Crowning glory
Early this year, when industrialist and aviator Vijaypat Singhania announced his intention to break the existing world record of high-altitude balloon flight, nobody doubted him.
Singhania not only shattered the 17-year-old record held by a Swedish national based in the UK, Per Lindstrand, of travelling 64,997 feet in a hot-air balloon above the earth in the USA, but bettered it by a good 4,855 feet when he was floating at 69,852 feet. This is at a height no living being had been and is nearly two-and-half times the height of Mount Everest.
The multi-crore “Project MI-70K” (“Mission Impossible 70,000 feet”), as Singhania’s adventure was christened, will be a crowning glory on Singhania’s series of achievements and honours in
Indian and world aviation.
“I have been an adventurous person all my life and wanted to do something that would lift my country’s image. I had thought of doing this balloon flight for the last seven to eight years,” he had told the media a few months ago.
Following the successful trailblazing balloon adventure, the 67-year-old chairman-emeritus of the Raymond Group, now joins the ranks of Yuri Gagarin, Charles Lindbergh, Amelia Earhart, Kalpana Chawla and a handful of mortals around the world, who became legends after scaling previously unscaled pinnacles of grit and glory.
Singhania shot into the limelight when he completed the fastest solo flight in a microlight aircraft from London to Ahmedabad — a distance of 5430 miles (approximately 8,738 km) — in 22 days in August-September 1988, creating a new record that was noted by the Guinness Book of Records.
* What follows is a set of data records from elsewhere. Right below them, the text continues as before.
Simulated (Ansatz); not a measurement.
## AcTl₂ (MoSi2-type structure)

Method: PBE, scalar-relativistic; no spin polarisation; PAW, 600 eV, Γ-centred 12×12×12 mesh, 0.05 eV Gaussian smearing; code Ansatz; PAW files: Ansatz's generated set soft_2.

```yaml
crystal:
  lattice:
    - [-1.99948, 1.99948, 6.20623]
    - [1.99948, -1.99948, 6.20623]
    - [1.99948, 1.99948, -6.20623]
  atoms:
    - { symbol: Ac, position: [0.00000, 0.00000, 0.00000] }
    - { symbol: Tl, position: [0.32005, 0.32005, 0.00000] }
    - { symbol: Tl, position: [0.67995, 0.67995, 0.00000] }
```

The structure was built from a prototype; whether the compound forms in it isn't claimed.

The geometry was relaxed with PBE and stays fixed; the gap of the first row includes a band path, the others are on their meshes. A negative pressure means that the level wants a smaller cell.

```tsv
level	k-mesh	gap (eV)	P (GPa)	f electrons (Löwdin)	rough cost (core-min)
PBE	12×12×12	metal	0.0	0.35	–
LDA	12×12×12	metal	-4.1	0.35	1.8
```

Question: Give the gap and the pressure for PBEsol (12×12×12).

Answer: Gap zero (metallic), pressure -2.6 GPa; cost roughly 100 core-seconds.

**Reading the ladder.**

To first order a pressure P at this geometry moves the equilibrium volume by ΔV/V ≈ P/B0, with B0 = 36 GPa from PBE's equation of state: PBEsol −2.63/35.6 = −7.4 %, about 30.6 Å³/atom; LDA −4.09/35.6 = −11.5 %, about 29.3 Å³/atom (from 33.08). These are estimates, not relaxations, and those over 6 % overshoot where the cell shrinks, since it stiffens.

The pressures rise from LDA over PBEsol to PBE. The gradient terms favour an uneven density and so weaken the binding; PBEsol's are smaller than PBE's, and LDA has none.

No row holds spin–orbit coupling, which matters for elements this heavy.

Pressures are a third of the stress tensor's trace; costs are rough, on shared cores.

In his memoirs, An Angel in the Cockpit, he narrated how he had encountered hostile reception in countries like Pakistan and Saudi Arabia and once his microlight almost crashed into the shark-infested Mediterranean Sea. He bagged the Federation Aeronautique Internationale (FAI)’s gold medal — considered the Nobel Prize equivalent of the world of aviation sports, following a 24-day 34,000 km odyssey during the World Air Race-1994.
An impressive 5,000-plus flying hours below his seat-belt, Dr Singhania has truly emerged a living legend in India — like another great aviation enthusiast, the Bharat Ratna, the late JRD Tata.